Forum: War Ensemble BBS

utf-8 support in gnu cobol (3.0, under linux)

From Mayer Goldberg@mayer.goldberg@gmail.com to comp.lang.cobol on Thu Sep 27 09:03:09 2018

From Newsgroup: comp.lang.cobol

Hello:
I don't quite understand the issue of utf-8 support in gnu cobol:
- When I use unicode characters in literal strings, all seems to work:
DISPLAY 'שלום לכולם! ﷽'.
Prints out some unicode characters to the screen to everyone's delight...
But when I try to see what integer value these characters have, e.g., using REDEFINES, I get strings that have the numerical value
WORKING-STORAGE SECTION.
01 unicode-char.
02 integer-value pic 9(4).
02 utf8-value redefines integer-value pic x(4).
And now when I do:
move 1488 to integer-value.
display utf8-value.
I get 1488 printed back at me. So I try further: I add
77 ws-utf8-value pic x(4).
and when I try to do a move to it:
move 1488 to integer-value.
move utf8-value to ws-utf8-value.
display ws-utf8-value.
I still get 1488... as a string.
So can someone please tell me how can I get at the integer value of a utf-8 character within gnu cobol? What am I missing?
Thanks,
Mayer
--- Synchronet 3.20a-Linux NewsLink 1.114

From Richard@riplin@azonic.co.nz to comp.lang.cobol on Thu Sep 27 12:12:32 2018

From Newsgroup: comp.lang.cobol

On Friday, September 28, 2018 at 4:03:10 AM UTC+12, Mayer Goldberg wrote:

Hello:

I don't quite understand the issue of utf-8 support in gnu cobol:

- When I use unicode characters in literal strings, all seems to work:

DISPLAY 'שלום לכולם! ﷽'.

Prints out some unicode characters to the screen to everyone's delight...

But when I try to see what integer value these characters have, e.g., using REDEFINES, I get strings that have the numerical value

WORKING-STORAGE SECTION.
01 unicode-char.
02 integer-value pic 9(4).
02 utf8-value redefines integer-value pic x(4).

And now when I do:

move 1488 to integer-value.
display utf8-value.

I get 1488 printed back at me. So I try further: I add

77 ws-utf8-value pic x(4).

and when I try to do a move to it:

move 1488 to integer-value.
move utf8-value to ws-utf8-value.
display ws-utf8-value.

I still get 1488... as a string.

UTF8 is a coding structure for 8bit characters. The basic characters are the same as ASCII and are held in one byte. Extended characters use two bytes or more, the first being a value outside the the normal character set of 00 to 7F.
Your 'integer-value' is PIC 9(4) which is display numeric. Each digit is represented by an ASCII numeric character. So '1488' is a 4 byte string.
In order to see the binary code value of a byte you need to redefine each character as a bit value, such as BINARY-CHAR UNSIGNED.

01 unicode-char.
02 utf8-value pic x(4).
02 utf8-codes redefines utf8-value.
03 utf8-code usage binary-char unsigned occurs 4.
Move each utf8 character to utf8-value and get the value of each byte in utf8-code[n]. Characters outside the range a-z, A-Z, 0-9 and some special characters may use more than one character position.

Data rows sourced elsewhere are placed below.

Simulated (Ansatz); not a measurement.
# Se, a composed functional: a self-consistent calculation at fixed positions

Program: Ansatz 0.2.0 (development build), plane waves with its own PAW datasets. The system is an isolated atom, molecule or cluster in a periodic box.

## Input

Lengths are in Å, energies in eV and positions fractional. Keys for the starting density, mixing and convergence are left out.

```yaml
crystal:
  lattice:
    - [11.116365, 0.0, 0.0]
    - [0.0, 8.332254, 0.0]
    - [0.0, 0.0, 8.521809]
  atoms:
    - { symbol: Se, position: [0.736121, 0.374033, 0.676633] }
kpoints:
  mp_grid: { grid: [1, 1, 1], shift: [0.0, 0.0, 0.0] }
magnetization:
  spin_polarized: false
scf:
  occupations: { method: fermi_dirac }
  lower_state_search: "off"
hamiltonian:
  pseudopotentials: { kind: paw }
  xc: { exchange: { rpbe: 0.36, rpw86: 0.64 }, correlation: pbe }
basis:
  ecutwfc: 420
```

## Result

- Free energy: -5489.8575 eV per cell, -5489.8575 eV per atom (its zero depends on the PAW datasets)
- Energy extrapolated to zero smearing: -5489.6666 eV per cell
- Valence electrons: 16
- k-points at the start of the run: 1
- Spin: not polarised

So can someone please tell me how can I get at the integer value of a utf-8 character within gnu cobol? What am I missing?

Thanks,

Mayer

--- Synchronet 3.20a-Linux NewsLink 1.114

From Mayer Goldberg@mayer.goldberg@gmail.com to comp.lang.cobol on Thu Sep 27 14:58:14 2018

From Newsgroup: comp.lang.cobol

Is this really that easy?? I entered the letter alef as a literal, which is 1488 in utf-8. Out came \215\144 in octal (why octal??). This is weird, because these are not the bytes that correspond to 1488, but anyway: When I tried entering the respective literals 141 and 100 into utf8-code(1), utf8-code(2), and printing utf8-value I didn't get alef. I thought the whole point of REDEFINES is that things are supposed to go in both directions (!). I can't have
symbolic characters alef 1488.
because the number needs to be between 0..255. So:
(1) Can I go both ways between utf8 and its integer representation?
(2) Can I use binary-short instead of binary-char to represent a single two-byte value?
(3) Can I define symbolic character names for utf8 characters?
Thanks,
Mayer
On Thursday, September 27, 2018 at 10:12:33 PM UTC+3, Richard wrote:

On Friday, September 28, 2018 at 4:03:10 AM UTC+12, Mayer Goldberg wrote:

Hello:

I don't quite understand the issue of utf-8 support in gnu cobol:

- When I use unicode characters in literal strings, all seems to work:

DISPLAY 'שלום לכולם! ﷽'.

Prints out some unicode characters to the screen to everyone's delight...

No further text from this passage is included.